Tuesday, November 09, 2010

RAISING THE ROOF

It's been a couple of weeks since we asked North Lincolnshire Homes for details about the money being invested in re-roofing houses in Woodbine Avenue, Central Square and West Square. Nothing has reached the Brigg Blog "in box" so we'll press ahead without the facts and figures and hope to bring you them later, should they be made available. You shouldn't use the phrase "council houses" these days, as it's not an accurate way to describe such properties. However, no-one can re-write history and the homes in all three streets were built for Brigg Urban District Council, not long after the First World War. They were modernised in 1973/4, some families getting inside toilets for the first time, plus central heating. Quite a few were sold off to long-standing tenants during Prime Minister Margaret Thatcher's Right to Buy campaign, taking them out of the ownership of Glanford Borough Council. But many continued to be rented through the era of North Lincolnshire Council and then came under the control of North Lincolnshire Homes. It's good to see investment being made in these properties, despite some being among the oldest (FORMER) council houses in the district. Brigg's main council house estates, of course, were:
1) Central Square/West Square/East Parade/Hawthorn Avenue.
2) Newlands - Ash Grove, Birch Avenue, Cherry Tree Avenue, Almond Grove, Elm Way.
3) Spring Bank/Northern Avenue, Sunningdale Avenue, Davy Crescent/Atkinson Avenue, South View Avenue, Highfield Grove (later enlarged with Horstead Avenue, Western Avenue, building going on into the 1960s).
Post-war we also gained the prefabs in Ancholme Gardens and Woodbine Grove (built as a temporary measure and long since demolished).
Many folk moved to Newlands, either side of the Second World War, from small two up, two down properties in the courts and alleyways running off Wrawby Street, which were then demolished to allow redevelopment.
As kids in the 1960s we always called the Spring Bank estate "The New Houses" which seems strange now, given their age.
Having lived in a Woodbine Grove prefab, a three-bedroomed terraced house in Central Square and right through the UDC's refurbishment scheme of the mid-1970s, I feel well qualified to pen these notes on the history of council houses in the town.
Could it be another BASH local history talk in the making?

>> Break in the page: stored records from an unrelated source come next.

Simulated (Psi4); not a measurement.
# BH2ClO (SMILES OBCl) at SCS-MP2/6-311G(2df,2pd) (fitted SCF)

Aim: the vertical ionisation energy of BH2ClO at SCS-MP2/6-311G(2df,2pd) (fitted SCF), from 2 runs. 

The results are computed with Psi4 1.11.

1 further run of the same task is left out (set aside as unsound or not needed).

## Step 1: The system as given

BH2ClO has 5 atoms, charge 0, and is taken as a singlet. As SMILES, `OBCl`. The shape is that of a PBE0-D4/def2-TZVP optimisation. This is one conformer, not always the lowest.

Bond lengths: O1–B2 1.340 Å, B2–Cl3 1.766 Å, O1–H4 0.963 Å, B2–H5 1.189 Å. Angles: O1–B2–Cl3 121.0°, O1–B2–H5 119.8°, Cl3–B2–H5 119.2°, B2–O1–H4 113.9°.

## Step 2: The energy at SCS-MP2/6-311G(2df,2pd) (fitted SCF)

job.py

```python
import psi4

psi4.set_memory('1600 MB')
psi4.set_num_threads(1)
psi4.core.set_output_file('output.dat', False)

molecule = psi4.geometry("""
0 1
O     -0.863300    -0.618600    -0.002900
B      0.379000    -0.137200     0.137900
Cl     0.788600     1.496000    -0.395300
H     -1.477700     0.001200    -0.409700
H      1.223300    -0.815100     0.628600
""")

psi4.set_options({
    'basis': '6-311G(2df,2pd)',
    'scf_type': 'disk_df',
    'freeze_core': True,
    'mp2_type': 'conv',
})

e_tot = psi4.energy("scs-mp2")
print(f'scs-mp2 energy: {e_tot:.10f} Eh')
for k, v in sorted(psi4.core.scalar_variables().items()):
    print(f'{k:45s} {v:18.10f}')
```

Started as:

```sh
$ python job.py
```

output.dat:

The refurbishment scheme was horrendous. Imagine living within what amounted to a building site, especially if you were supposed to be preparing for important school exams. It's worth a BASH talk all of its own. Other folk, from other streets, would be able to add their own memories to mine. The great Ted Dodd did us proud one week, with a hard-hitting story in the Lincolnshire Times. But the UDC was on its way out, to be replaced by the new Glanford authority.